From 756109cf543af655bbc1a6a879c41d64d922505c Mon Sep 17 00:00:00 2001
From: introspec <31136975+specke@users.noreply.github.com>
Date: Fri, 10 Dec 2021 00:14:48 +0000
Subject: [PATCH] Added the latest 'fast' decompressor

(for the old (v1.x) version of the format)
---
 asm/Z80/unzx0v1_fast.asm | 188 ++++++++++++++++++++++++++++++++++++++-
 1 file changed, 187 insertions(+), 1 deletion(-)

diff --git a/asm/Z80/unzx0v1_fast.asm b/asm/Z80/unzx0v1_fast.asm
index 421376d..9e72870 100644
--- a/asm/Z80/unzx0v1_fast.asm
+++ b/asm/Z80/unzx0v1_fast.asm
@@ -1 +1,187 @@
-dummy
+;
+;  Speed-optimized ZX0v1 decompressor by spke & uniabis (190 bytes)
+;
+;  ver.00 by spke (27/01-23/03/2021, 191 bytes)
+;  ver.01 by spke (24/03/2021, 193(+2) bytes, fixed a bug in the initialization)
+;  ver.02 by uniabis (25-29/03/2021, 191(-2) bytes, +0.5% speed, fixed a bug in the gamma code reader)
+;  ver.03 by uniabis (16/08/2021, 190(-1) bytes)
+;  ver.04 by spke (07-08/12/2021, updated info, renamed to reflect the use of the old compression format)
+;
+;  Original ZX0 decompressors were written by Einar Saukas
+;
+;  This decompressor was written on the basis of "Standard" decompressor by
+;  Einar Saukas and optimized for speed by spke and uniabis. This decompressor is
+;  about 5% faster than the "Turbo" decompressor, which is 128 bytes long.

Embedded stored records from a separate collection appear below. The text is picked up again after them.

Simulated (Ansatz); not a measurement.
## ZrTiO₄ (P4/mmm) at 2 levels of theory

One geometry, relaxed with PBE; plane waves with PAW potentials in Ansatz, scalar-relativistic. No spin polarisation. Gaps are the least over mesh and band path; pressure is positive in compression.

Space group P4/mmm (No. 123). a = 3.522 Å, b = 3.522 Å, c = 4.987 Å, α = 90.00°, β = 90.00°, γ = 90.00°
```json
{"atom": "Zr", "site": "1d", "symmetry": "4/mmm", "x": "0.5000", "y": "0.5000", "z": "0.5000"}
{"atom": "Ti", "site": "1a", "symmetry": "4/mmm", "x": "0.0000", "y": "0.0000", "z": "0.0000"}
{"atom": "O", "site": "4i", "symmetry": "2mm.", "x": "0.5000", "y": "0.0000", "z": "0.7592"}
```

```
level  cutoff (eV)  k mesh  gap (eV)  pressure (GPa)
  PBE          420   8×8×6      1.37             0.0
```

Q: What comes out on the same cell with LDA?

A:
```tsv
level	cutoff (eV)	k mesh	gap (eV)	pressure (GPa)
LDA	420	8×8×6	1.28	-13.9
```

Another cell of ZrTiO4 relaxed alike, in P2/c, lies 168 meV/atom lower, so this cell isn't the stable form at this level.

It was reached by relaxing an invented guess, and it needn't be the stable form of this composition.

+;  It has about the same speed as the 412 byte version of the "Mega" decompressor.
+;  
+;  The decompressor uses AF, AF', BC, DE, HL and IX and relies upon self-modified code.
+;
+;  There are two compressors available for ZX0 format. The official optimal compressors
+;  by Einar Saukas are available from https://github.com/einar-saukas/ZX0
+;  They can be invoked as follows:
+;
+;  zx0.exe file_to_be_compressed name_of_compressed_file.zx0 (for compressors ver.1.x), or
+;  zx0.exe -c file_to_be_compressed name_of_compressed_file.zx0 (for compressors ver.2.x)
+;
+;  Option -c indicates the use of the "old" ver 1.x compression format assumed by this decompressor.
+;
+;  An alternative heuristic compressor "Salvador" has been developed by Emmanuel Marty,
+;  see https://github.com/emmanuel-marty/salvador
+;
+;  It has fractionally lower compression ratio compared to the official compressor,
+;  but works much faster, so may be a better fit for the majority of development needs.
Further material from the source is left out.